On my way through the building (I'm still trying to figure the place out since the recent construction and additions) I met the secretary again; then the pastor, who happened to mention that there was an electronic organ in the chapel. Of course! Our own church has three worship spaces, each with an instrument, and sometimes I have to duck into one of the others when the first one doesn't pan out. We only have one organ, though; they have two. Well, kind of. It was electronic, and I wasn't sure it would work out but a voice inside told me to try it anyhow.
It had two full manuals and a full pedal board, so despite the tinny sound and some keys that stuck, I logged about 90 minutes of practice. The organ was back in the corner and felt a little constricted so the extensive pedal work in the piece was an additional challenge, or to put it another way, I had the privilege of figuring out how to deal with an additional challenge.

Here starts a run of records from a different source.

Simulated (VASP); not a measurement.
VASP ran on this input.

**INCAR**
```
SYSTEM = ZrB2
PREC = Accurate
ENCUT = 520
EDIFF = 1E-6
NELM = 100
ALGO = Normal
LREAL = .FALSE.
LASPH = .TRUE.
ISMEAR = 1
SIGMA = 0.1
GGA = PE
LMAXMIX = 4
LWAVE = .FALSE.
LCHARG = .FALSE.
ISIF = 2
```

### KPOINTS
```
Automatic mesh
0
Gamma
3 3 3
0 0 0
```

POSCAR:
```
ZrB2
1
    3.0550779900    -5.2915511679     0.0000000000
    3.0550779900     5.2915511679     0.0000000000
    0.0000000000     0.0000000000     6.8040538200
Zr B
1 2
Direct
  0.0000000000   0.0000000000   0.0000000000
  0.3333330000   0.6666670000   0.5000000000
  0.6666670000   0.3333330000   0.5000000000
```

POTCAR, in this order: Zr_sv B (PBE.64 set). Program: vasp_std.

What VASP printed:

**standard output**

While I was practicing, the guy from the sanctuary (Jack, the equivalent of our Doug, the business manager) popped his head in and said he'd be done sooner than he had thought, so I got to spend the last half hour on the sanctuary organ.
This provided an additional challenge. That organ has three manuals, rather than the two I play in Illinois (the one I regularly played in Baltimore had three but that's been nearly a decade) so the dimensions were different. The pipes were also on the other side of the church, about 40 feet away, so there was some delay between hitting the keys and hearing the sound. I adjusted to that rather well, which is a useful thing for an organist to be able to do, and because of the wet acoustics I took a slower tempo, probably also useful as a practice strategy five days before the service on a piece that it is tempting to try to fly through. For an organist, being able to adjust to a different instrument and a different acoustic is particularly important because there is a wide range in both; any appearance in somebody else's church for a service or a concert is going to require figuring out a new situation fast and dealing with it well.
So what did we learn? Despite the unpromising beginnings I had a very useful day of practice. It always helps to
be flexible
be cheerful
be ready for anything
talk to people and find things out
be ready to adjust to new acoustic situations and different angles
Or, as our friend Dr. Craig Jessop likes to say, "work hard; be nice."
On my way to the church this afternoon I heard someone on the radio talking about seeing frustration as a tool rather than an obstacle. It turned out to be the theme for the day. Just the right combination of being ready to adjust and being ready to take advantage of any opportunity (persistence) paid off. Plus I met or re-met several of the really friendly folks at Sycamore Presbyterian, and got the kind of practice that you only get in unusual situations, which is a rare and valuable kind of practice. You can't practice dealing with tricky situations except when you are in them!